St. Chrysostom asks, "Why then are not all men saved, if God wills all to be saved?" and he answers, "Because every man's will does not coincide with His will, and He forces no man."

St. Augustine: "God wills all men to be saved, but not so as to destroy their free will."

We cannot have partial free will. A woman cannot be 99% pregnant. Either she is or she isn't. Same with free will. There is no occult magic that prevents us from choosing to reject God after we are baptized. God does not say, "Hey folks, you have the ability to choose until you are baptized. After baptism I will force you to remain in my friendship whether you like it or not." Love must be chosen each and every second of our lives.

Thus, because of free will we can choose to sin, before and after baptism. So what are the effects of this sin after baptism. Your friend seems to suggest that nothing happens, that our salvation is secure no matter what we do. This violates Biblical teaching, as well as the sense God gave a toadstool.

The Bible says that there are sins that are deadly (mortal). These deadly sins effect spiritual death. If we are spiritually dead then we have lost friendship with God that we attained at baptism.

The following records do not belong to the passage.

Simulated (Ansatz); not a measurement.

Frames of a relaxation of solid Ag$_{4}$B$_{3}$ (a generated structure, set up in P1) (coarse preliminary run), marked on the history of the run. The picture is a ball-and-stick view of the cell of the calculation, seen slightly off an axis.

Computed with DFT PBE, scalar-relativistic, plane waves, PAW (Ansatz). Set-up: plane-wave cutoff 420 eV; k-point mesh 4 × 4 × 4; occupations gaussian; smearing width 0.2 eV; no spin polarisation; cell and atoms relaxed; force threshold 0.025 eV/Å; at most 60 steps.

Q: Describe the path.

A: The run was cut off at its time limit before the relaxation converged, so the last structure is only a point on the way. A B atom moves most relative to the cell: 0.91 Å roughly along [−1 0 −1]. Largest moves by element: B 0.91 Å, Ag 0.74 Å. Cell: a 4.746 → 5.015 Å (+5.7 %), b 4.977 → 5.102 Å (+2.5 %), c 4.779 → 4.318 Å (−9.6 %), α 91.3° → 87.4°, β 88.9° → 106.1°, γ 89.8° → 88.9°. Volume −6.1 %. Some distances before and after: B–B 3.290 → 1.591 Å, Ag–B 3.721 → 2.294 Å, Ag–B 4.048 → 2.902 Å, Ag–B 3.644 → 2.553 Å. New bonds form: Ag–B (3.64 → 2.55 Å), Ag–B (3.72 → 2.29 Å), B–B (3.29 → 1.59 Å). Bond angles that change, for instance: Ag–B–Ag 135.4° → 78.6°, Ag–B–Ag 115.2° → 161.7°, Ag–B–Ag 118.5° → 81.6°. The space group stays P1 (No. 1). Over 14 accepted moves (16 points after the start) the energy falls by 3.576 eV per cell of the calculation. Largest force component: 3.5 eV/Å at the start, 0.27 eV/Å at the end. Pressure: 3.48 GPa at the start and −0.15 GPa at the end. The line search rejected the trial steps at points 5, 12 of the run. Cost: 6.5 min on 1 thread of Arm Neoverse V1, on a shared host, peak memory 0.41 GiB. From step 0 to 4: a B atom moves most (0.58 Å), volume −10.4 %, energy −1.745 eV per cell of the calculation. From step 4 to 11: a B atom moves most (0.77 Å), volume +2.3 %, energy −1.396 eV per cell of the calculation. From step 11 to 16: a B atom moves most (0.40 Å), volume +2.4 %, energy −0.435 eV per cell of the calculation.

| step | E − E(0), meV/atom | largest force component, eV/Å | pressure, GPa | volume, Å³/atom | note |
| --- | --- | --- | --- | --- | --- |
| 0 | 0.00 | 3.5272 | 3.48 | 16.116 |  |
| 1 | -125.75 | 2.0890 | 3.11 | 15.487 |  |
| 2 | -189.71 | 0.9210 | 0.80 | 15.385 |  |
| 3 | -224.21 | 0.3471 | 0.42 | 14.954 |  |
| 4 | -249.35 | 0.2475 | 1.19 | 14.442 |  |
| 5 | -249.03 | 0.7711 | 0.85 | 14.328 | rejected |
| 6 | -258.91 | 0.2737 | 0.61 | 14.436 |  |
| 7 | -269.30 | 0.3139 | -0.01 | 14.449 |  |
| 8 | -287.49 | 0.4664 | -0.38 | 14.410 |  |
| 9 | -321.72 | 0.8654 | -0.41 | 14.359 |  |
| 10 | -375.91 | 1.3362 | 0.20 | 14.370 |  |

1 John 5:16 states: "If any one sees his brother committing what is not a deadly sin, he will ask, and God will give him life for those whose sin is not deadly. There is a sin which is deadly; I do not say that one is to pray for that. All wrongdoing is sin, but there is a sin but there is a sin which is not deadly."

This verse proves the Catholic teaching that there are venial sins (sin not deadly) and mortal sins (sins that are deadly).

When we have severed our relationship with God and entered spiritual death through our mortal sin, we must make a new act of contrition through the Church. It is through the Church we came into God's grace through baptism, and we must return to the Church to restore God's saving grace to us when we sin mortally. To accomplish this God have us the Sacrament of Confession. Jesus himself affirms this.

In John 20:22-23 Jesus ordained (breathed on the disciples for them to receive the Holy Spirit in Holy Orders) and said to them: "If you forgive the sins of any, they are forgiven; if you retain the sins of any, they are retained."

Here Jesus gave his priests the delegated power to forgive in the Sacrament of Confession.

Did Christ die for all? Yes. "And he died for all, that those who live might live no longer for themselves but for him who for their sake died and was raised" (2 Corinthians 5:15).

The catechism states:

605 At the end of the parable of the lost sheep Jesus recalled that God’s love excludes no one: ‘So it is not the will of your Father who is in heaven that one of these little ones should perish.’  He affirms that he came ‘to give his life as a ransom for many’; this last term is not restrictive, but contrasts the whole of humanity with the unique person of the redeemer who hands himself over to save us. (my emphasis) The Church, following the apostles, teaches that Christ died for all men without exception: ‘There is not, never has been, and never will be a single human being for whom Christ did not suffer.

1019 Jesus, the Son of God, freely suffered death for us in complete and free submission to the will of God, his Father. By his death he has conquered death, and so opened the possibility of salvation to all men (my emphasis).  

Is Christ the perfect sacrifice? Yes. Jesus had to be perfect in order to by the sacrificial lamb to pay the penalty for sin. His sacrifice for us is perfect and complete. By "his death he has conquered death, and so opened the possibility of salvation to all men." 

Does this mean that when we are baptized we are guaranteed heaven? No. The sacrifice of Christ good enough to take away our sins, but God is not going to force us to accept that grace. Such a guarantee, such a violent act to force us, would violate Free Will.  God does commit violence to the nature that He gave us as His image in order to force us to do His will. He wants us to love Him and love must be chosen each and every moment. This means that we can reject God after baptism, and indeed we do each and every time we commit a mortal sin (a deadly sin) that destroys the saving grace within us.

But, God does not abandon us to the whims of our will. He offers each of us the opportunity to restore friendship with Him in the Sacrament of Confession and gives us all the tools we need to remain in His friendship through His Church and in his Saints.

Your friend may never accept any of this, but you can pray for him that his eyes will be opened. In this task we may join St. Paul in his prayer, "...that the God of our Lord Jesus Christ, the Father of glory, may give you (him) a spirit of wisdom and of revelation in the knowledge of him, having the eyes of your hearts (his heart) enlightened, that you may know what is the hope to which he has called you (him)..."

God Bless,
Bro. Ignatius Mary

 

P.S. When Christ died on the Cross there were dead who were resurrected, but not all the dead. Matthew 27:52 says "many bodies of the saints who had fallen asleep were raised...they went into the holy city and appeared to many."

If the dead in Abraham's Bosom were all resurrected there would have been no need for Christ to descend into hell (Abraham's Bosom) to set the captives free and bring them into heaven.

Only Matthew records this event and we are not given any more information about it. Most likely this happened to authenticate that Christ was indeed God who is Lord over death. On the third day Christ not only proved he is the Lord over death, but that he conquered death by his own resurrection by his own power.